The fall of PANTERA could have been predicted by anyone keeping an eye on the band for the last few years. Increasingly erratic performances and behavior from singer Philip Anselmo, as well as his predilection for going off and attempting enough side projects to fill a record store, made it clear that the quartet was dividing into two camps. So when Philip ran off to record a new DOWN album — taking bassist Rex Brown with him — and then plunged right into recording and touring with SUPERJOINT RITUAL, it was merely a formality when he announced that he was done with PANTERA. Or that they were done with him. Sadly, Anselmo's story seemed to change daily for a while.
While Philip has certainly been busy with projects of varying quality and popularity (SUPERJOINT RITUAL is either routinely praised as a return to old-school thrash or dismissed as junk by the readers of this site, for instance), the seeming dissolution of PANTERA left its founders, the brothers Abbott — otherwise known as guitarist Dimebag Darrell and drummer Vinnie Paul — momentarily up feces river without an outboard motor. No singer, no bassist (with Brown pretty much vanishing after the failure of the second DOWN disc), and no plan.
But now they have a plan — DAMAGEPLAN, to be precise. With former HALFORD guitarist Patrick Lachman a surprising choice on lead vocals, and previously unknown Bob Zilla on bass, the boys have roared back with an album that may not always please fans of the latter, ultra-brutal PANTERA efforts, but is probably in some ways truer to their original concept of the heavier PANTERA that first broke through with "Cowboys From Hell" back in 1990.
"New Found Power" is a good album, not a great one. This is clearly a metal band and a metal record, but with a heightened approach to melody that may, as suggested earlier, throw some PANTERA fans off but is perfectly acceptable within the context of a still ruggedly heavy sound as this. Lachman is an adequate, resourceful vocalist, but his glaring flaw — and what possibly prevents "New Found Power" from being a killer debut — is that he simply has no personality of his own right now. He's a generic metal vocalist, and even though this is not PANTERA, he's still indirectly following a frontman who had so much personality that half his problem was not knowing what to do with it.

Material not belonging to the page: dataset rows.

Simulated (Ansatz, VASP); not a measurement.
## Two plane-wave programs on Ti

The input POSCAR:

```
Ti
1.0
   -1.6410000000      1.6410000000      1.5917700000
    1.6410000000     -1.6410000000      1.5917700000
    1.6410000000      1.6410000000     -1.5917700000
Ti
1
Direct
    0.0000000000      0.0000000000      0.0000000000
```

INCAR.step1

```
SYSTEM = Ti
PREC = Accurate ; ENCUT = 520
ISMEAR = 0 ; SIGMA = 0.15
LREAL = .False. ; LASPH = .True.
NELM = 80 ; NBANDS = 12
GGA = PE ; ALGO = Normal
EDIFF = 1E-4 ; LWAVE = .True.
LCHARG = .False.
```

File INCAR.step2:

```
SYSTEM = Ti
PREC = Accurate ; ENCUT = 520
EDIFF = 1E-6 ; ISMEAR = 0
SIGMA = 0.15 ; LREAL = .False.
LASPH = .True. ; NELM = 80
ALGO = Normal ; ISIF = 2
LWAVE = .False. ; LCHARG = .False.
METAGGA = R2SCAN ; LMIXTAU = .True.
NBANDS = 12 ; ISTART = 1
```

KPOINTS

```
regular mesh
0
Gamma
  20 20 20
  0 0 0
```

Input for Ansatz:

There's plenty of solid riffing on "New Found Power", and several songs that do recall vintage PANTERA. "Breathing New Life" has the complex rhythmic turns and precision chugging guitars we all know and love, while Lachman sounds uncannily like Anselmo at moments in the song. "Fuck You" is an unrelenting thrasher enlivened by the unmistakable vocals of SLIPKNOT's Corey Taylor, while "Explode" is another midpaced cruncher that could have come straight off "Cowboys From Hell".
"Save Me" gives the first real inkling that the Abbott brothers plan to take this band in different directions. Lachman adopts a more melodic style of singing on the verses here and the song has a moderately catchy chorus that screams "radio" and would never have escaped the rehearsal room during the latter PANTERA years. It's not a bad song nor a toothless one, but it's clearly the most commercial that these players have sounded since before Darrell changed his nickname from Diamond to Dimebag.
"Cold Blooded" ushers in the album's latter third, which is the most varied section of the disc. "Blink Of An Eye" is another more melodic, radio-oriented rocker, while "Moment Of Truth" combines a subtle Southern twang with some ZEPPELINesque electric slide. The album's closer, "Soul Bleed", is perhaps the most startling cut of all: nearly all acoustic, it features vocal harmonies from Zakk Wylde that make it sound like nothing less than ALICE IN CHAINS.
Oddly, the production sounds a bit thin — Vinnie and Dime's normally dependable sound doesn't come across as thick here as it has in the past. Yet as "New Found Power" comes to a close, it's evident that Vinnie and Dimebag are trying to keep certain elements from the classic PANTERA sound, perhaps bring in some older styles that they abandoned along the way, and make it all sound fresh. That's a daunting challenge, even for seasoned musicians like these boys. While they're not reinventing the steel (ha, ha) on "New Found Power", DAMAGEPLAN churns out solid, straight — if somewhat undercooked — metal that shows these cowboys haven't lost their touch.